Debbie Izard retires after 50 years working for Taco Via

“She’ll be missed; a lot of people like to ask about her and greet her,” said Tim Dengel, Taco Via general manager, adding that Izard had a knack for remembering customers’ faces, names, family stories and, oftentimes, their favorite orders. Debbie Izard, pictured, started working at Taco Via in 1971.

After working for Taco Via for the past 50 years, Debbie Izard is retiring so she can focus on her family.

Izard’s first day at Taco Via was Feb. 22, 1971 at the restaurant’s original location near 75th and Metcalf. For the past five decades, Izard made a lot of friends at work, especially with customers.

She was a constant face for the regulars who grew up in Shawnee Mission and are now taking their own children and grandchildren to the restaurant at 95th and Antioch. Izard said she will miss everyone a lot.

“I’ll miss seeing the people’s kids growing up to be grandparents,” she added.

She did everything — food preparations, dishwashing, office work — and for the past 15 years, including running the cash register up front.

Debbie Izard made friends with many coworkers and customers over the years. Some of those friendships are shared on a Facebook page called I Love the Taco Via. Photo via Facebook.

“She’ll be missed; a lot of people like to ask about her and greet her,” said Tim Dengel, general manager, adding that Izard had a knack for remembering customers’ faces, names, family stories and, oftentimes, their favorite orders.
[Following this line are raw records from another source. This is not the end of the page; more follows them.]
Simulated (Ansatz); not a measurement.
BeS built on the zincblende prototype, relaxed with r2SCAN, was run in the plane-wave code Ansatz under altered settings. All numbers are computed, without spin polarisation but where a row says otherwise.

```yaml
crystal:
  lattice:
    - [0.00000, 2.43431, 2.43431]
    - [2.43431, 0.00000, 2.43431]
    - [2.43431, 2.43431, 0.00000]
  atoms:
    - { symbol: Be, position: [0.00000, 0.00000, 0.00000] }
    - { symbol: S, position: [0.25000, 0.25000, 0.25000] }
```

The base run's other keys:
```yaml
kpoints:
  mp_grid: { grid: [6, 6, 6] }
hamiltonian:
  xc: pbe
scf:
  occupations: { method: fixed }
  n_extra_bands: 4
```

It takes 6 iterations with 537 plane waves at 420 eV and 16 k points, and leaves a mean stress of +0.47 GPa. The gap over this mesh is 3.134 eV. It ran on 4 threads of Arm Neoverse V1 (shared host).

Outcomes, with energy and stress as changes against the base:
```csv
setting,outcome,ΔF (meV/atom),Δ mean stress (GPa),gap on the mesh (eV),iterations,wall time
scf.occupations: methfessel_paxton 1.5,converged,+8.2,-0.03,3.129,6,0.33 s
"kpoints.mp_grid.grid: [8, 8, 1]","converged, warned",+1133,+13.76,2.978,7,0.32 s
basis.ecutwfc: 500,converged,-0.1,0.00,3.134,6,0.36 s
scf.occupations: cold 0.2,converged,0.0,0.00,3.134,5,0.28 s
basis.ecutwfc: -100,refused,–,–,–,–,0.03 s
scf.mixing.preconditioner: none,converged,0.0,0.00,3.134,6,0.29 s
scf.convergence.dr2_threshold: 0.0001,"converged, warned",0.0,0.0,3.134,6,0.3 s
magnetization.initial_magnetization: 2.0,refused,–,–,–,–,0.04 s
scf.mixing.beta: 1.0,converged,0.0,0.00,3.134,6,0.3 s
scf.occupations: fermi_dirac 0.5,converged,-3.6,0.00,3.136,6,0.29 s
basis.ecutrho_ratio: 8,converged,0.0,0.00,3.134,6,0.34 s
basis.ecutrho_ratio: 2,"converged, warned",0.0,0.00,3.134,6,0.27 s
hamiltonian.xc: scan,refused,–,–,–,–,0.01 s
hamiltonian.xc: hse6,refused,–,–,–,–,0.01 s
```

Dengel said Izard was reliable and responsible for keeping track of things at the restaurant. In many ways, he depended on her to keep things afloat. They’ve worked together since the mid-1990s.

“If we ever had to do this again, and I had to pick teammates, she’d probably have to be my first pick,” Dengel said. “Throughout those 25 years, a majority of it, I knew what she was gonna do, I knew how she did it, and she was always there.”

Izard shared her thankfulness for customers and coworkers over the years as well as Chuck and Pat Kraus, the owners.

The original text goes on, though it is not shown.